Collage by Edward Kanarecki.

Timeless Design. Maison Rabih Kayrouz AW21

Rabih Kayrouz delivered a beautiful, beautiful collection for autumn-winter 2021. It’s a fine edit of timeless designs, that are both elegant and comfortable. “I’ve always wanted to make my work like uniforms,” he explained to Vogue. “I look at my work less as a fashion object than a design object. What’s good about design is that it lasts over time despite trends. It’s not just a spur-of-the-moment fashion impulse.” A graceful yet statuesque jacket structured shoulders comes in versatile, universally flattering iterations like black velvet  or tennis stripes. Likewise, the designer’s best-selling straight coat – which typically is worn open – is now engineered so that the wearer can button in a panel for more protection from the elements. In the same spirit, Kayrouz revisited his idea archive for “gesture” pieces, spanning a gold lamé bustier dress that coaxes glamour out of a single square of fabric, a poncho-like trench anchored simply by its cuffs, and a skirt that evokes a sarong with a couture touch. Fluid numbers include dresses in an ink-blot print that resembles the season’s omnipresent leopard print without going literal; lavaliere blouses with tails trailing behind; and haute takes on the shirtdress. The collection reflects Maison Rabih Kayrouz’s stance that it’s the wearer who “makes” the clothes.

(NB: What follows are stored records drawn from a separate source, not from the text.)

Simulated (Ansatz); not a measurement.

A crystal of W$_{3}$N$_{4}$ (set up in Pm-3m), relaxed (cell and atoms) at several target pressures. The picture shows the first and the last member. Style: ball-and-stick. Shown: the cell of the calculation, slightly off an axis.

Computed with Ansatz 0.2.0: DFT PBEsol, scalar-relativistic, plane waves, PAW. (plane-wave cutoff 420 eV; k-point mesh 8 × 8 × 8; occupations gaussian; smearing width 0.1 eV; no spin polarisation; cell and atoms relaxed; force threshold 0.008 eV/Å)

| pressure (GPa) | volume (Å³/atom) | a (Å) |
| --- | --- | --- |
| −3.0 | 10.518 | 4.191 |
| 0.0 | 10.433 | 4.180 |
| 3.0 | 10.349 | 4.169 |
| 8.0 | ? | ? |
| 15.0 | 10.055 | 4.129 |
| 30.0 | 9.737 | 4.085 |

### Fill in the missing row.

Collage by Edward Kanarecki.

Mayfair Lady. Andreas Kronthaler for Vivienne Westwood AW21

 For Andreas Kronthaler and Vivienne Westwood, one unintended consequence of lockdown was a passionate rediscovery of My Fair Lady. Combined with a timely refurbishment of their 1980s vintage couture store on London’s Davies Street, the result was a collection and video titled Mayfair Lady. “It’s an incredible place,” said Kronthaler of the area. “It’s full of history, and you can feel that it was once the center of the world’s most powerful country.” In the autumn-winter 2021 collection’s film, the couple and their talented cast (headed by Caroline Polachek!) showcase Kronthaler’s collection in and around the store, strolling giddily past the London streets. The collection is a joyfully haphazard collage of references (flower girl headpiece, professor’s robe, and so on) sprinkled within a typically anarchic Kronthaler context. Many of the pieces were upcycled, and the designer said his shapes were sometimes dictated by the scraps of fabric available. “We express ourselves in clothes when we dress up,” said Kronthaler in his press notes. Timeless truth.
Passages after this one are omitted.